The dual challenge Australian mining faces today

Top view shot of two industrial workers wearing reflective jackets standing on mining worksite outdoors using digital tablet

The prospect of digital mining brings with it a swathe of questions, and it’s not just about achieving the desires of increased productivity and reduced downtime.

There’s a larger query facing Australian mining and it’s quite the noteworthy catch-22.

While Australian mining companies have starry eyes at the prospect of increased automation and electrification, it’s critical to consider the sustainability of any technological venture.

As the appetite for resources continues to climb in an ever-advancing world, AspenTech Metals and Mining vice president and general manager Jeannette McGill said the sector has plenty to consider.

“The demand for these resources is going nowhere,” McGill said.

“The demand for battery metals is going to be up 500 per cent by 2050. So that really underpins, together with the batteries, the electric vehicles, together with the infrastructure that’s required for modernisation of businesses, cities, countries as well as the need for connectivity in electronics.

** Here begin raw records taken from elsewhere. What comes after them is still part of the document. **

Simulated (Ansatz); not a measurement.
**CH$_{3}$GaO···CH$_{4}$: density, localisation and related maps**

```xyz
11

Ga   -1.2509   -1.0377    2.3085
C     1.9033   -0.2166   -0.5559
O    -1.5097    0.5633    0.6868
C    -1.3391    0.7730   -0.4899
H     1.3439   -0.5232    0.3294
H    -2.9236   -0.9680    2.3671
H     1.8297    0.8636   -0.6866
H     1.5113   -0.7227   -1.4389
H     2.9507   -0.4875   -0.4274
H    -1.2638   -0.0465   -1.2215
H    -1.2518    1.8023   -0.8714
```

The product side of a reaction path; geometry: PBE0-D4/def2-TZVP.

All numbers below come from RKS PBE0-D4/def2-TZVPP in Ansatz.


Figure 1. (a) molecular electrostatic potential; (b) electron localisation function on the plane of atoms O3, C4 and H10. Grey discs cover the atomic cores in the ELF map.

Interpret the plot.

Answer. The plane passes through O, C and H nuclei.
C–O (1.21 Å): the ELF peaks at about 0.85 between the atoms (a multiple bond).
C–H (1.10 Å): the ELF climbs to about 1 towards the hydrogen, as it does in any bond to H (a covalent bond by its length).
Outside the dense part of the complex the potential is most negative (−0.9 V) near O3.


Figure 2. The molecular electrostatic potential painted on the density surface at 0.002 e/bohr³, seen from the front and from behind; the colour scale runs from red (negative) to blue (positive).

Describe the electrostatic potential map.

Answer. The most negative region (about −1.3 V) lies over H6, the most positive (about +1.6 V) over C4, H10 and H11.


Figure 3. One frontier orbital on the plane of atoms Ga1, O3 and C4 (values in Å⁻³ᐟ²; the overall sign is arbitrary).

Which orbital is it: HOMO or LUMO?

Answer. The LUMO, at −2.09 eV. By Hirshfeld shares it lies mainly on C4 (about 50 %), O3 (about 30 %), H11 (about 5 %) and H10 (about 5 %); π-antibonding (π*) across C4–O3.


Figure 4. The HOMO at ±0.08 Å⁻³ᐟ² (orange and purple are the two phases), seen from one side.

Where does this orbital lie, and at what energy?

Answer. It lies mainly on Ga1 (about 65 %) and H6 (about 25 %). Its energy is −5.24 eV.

“All of those things are going to continually underpin a demand for metals.”

A 2020 report from the World Bank indicated battery metals such as cobalt, lithium and graphite will have to increase by 500 per cent by 2050 to cater for the growing demand for clean energy technologies.

These are the critical resources fuelling the digitalised world.

But as the mining sector reacts to this demand, there’s critical considerations they must contemplate – ones which underpin the very concept of digital mining.

“For the global metals and mining sector, it’s about being able to provide and service the demand for metals, but the dual challenge comes about – how do we do this in a highly-sustainable remit which takes into account the challenge of being able to have a license to operate in and around the geographies,” McGill said.

“That, therefore, is the big driver for the digital mine, because with the digital mine, the opportunity to be able to be far better around one’s consumption of inputs and resources – things like water, things like energy, things like power.

“It also means that the human capital will be different in terms of who actually works on these mines and so, really at the end of the day, the digital mine of the future is really allowing the world to perform a whole lot more sustainably around this dual challenge.”